Why Is Customer Data Privacy Important In Your Helpdesk Software?

In this digital age, customer data has become a highly sought-after commodity. Cyber attackers can profit from possessing this valuable information. Thus legitimate data privacy policies and robust data protection have become key determinants of business success.

If you experience a data leakage or you are accused of data mishandling, you will be faced  with a compromised reputation and lower sales numbers as a result. Many customers may decide not to do business with you again, putting your business at risk. It is possible you may never recover from this loss.

Would you like to avoid this scenario? If you answered yes, then feel free to read the rest of the article to learn why customer data privacy is important and how a security- and privacy-focused  helpdesk software can help you.

1. What is Data Privacy?

Data privacy is a broad term, hence the surrounding confusion. Essentially it falls under the data protection category and implies all kinds of practices regarding data collection, processing, and storage. Be careful not to mix up data privacy with data protection. The distinction between these two concepts is one of the most common questions these days.

Data privacy is focused on defining how a company can use customer data. On the other hand, data protection safeguards your data to stop hackers from gaining unauthorized access to it. You can learn more about their key differences in our article  “A Complete Explanation: Data Privacy vs Data Protection."

Due to the danger of data misuse, there are certain rules that form a company’s data policy that every employee needs to follow. Above all, the policy needs to respect consumer rights guaranteed by local data privacy laws. Therefore, you need to have consent for any data action you are planning in the future.

2. Who Can Access Your Data?

Personally identifiable information (PII) ownership has become an important asset as many companies’ revenues and policy compliance depend on it. There are two lawful assessors to this data, the customer and the authorized company.

At this level, data processing is based on legitimate purposes and everything is in the right order. However, when a customer gives their  consent for a company to access their data, it becomes hard to have full control over how that information is used. There are specific threats you need to keep an eye on.
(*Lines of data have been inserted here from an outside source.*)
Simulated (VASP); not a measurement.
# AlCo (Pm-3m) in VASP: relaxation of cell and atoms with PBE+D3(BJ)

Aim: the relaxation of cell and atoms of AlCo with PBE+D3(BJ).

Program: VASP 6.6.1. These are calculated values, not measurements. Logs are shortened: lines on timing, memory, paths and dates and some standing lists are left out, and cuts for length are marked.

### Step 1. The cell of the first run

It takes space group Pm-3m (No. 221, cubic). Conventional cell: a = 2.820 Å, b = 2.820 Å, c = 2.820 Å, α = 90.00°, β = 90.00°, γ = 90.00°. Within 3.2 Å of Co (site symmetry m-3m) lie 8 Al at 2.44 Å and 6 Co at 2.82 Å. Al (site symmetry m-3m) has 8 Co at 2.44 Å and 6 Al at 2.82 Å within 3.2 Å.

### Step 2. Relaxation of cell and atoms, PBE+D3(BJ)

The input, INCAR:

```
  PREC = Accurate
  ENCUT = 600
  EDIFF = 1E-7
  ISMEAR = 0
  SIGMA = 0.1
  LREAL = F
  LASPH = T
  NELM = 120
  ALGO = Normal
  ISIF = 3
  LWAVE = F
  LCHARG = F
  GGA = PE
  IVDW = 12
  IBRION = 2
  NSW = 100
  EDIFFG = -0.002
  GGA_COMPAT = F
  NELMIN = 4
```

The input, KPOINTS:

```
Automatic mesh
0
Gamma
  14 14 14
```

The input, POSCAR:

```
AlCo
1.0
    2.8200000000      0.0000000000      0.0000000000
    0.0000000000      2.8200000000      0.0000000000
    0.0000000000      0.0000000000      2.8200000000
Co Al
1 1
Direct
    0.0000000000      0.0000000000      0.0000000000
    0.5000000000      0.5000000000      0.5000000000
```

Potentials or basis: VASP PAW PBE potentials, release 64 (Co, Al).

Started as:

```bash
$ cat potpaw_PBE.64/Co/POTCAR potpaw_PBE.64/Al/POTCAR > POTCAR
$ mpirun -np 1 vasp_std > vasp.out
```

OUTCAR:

The three major threats to your customers’ data privacy are:

  • Government surveillance: Unfortunately, politicians can benefit from our information too. The government surveillance program PRISM collected data from Apple’s, Facebook’s, and Google’s servers, creating one of the top public data controversies of our century. In this case, the government had direct access to consumers’ search history, email content, file transfers, and even live chats. And they were doing all of that without your approval. That wasn’t  nice, right?
  • Third-party applications: This might be the biggest threat to sustainable data privacy. Nowadays there are many apps that allow Facebook login. When you log in to another application with your Facebook account, you voluntarily give data access authorization to the third party, endangering the legitimate use of your data. You might remember the scandal with Cambridge Analytica from 2018, when the company illegally collected data from more than 50 million Facebook users. This sounds quite horrifying.
  • Data breaches: This security and data privacy challenge implies multiple enemies. We live in a world of hackers who are using numerous mechanisms to get our personal information, such as banking details or identity data. Techniques such as installing malware on your servers, phishing, and keylogging can result in your data being stolen. Once a hacker breaks into your system, they can extract company as well as employee and customer data.

Learning about customer data privacy will help you take control over both your personal and your company's online presence and stop unlawful data harvesting. In addition, installing a helpdesk software that has a strong focus on data security and is compliant with data policies can help you fight against all these threats.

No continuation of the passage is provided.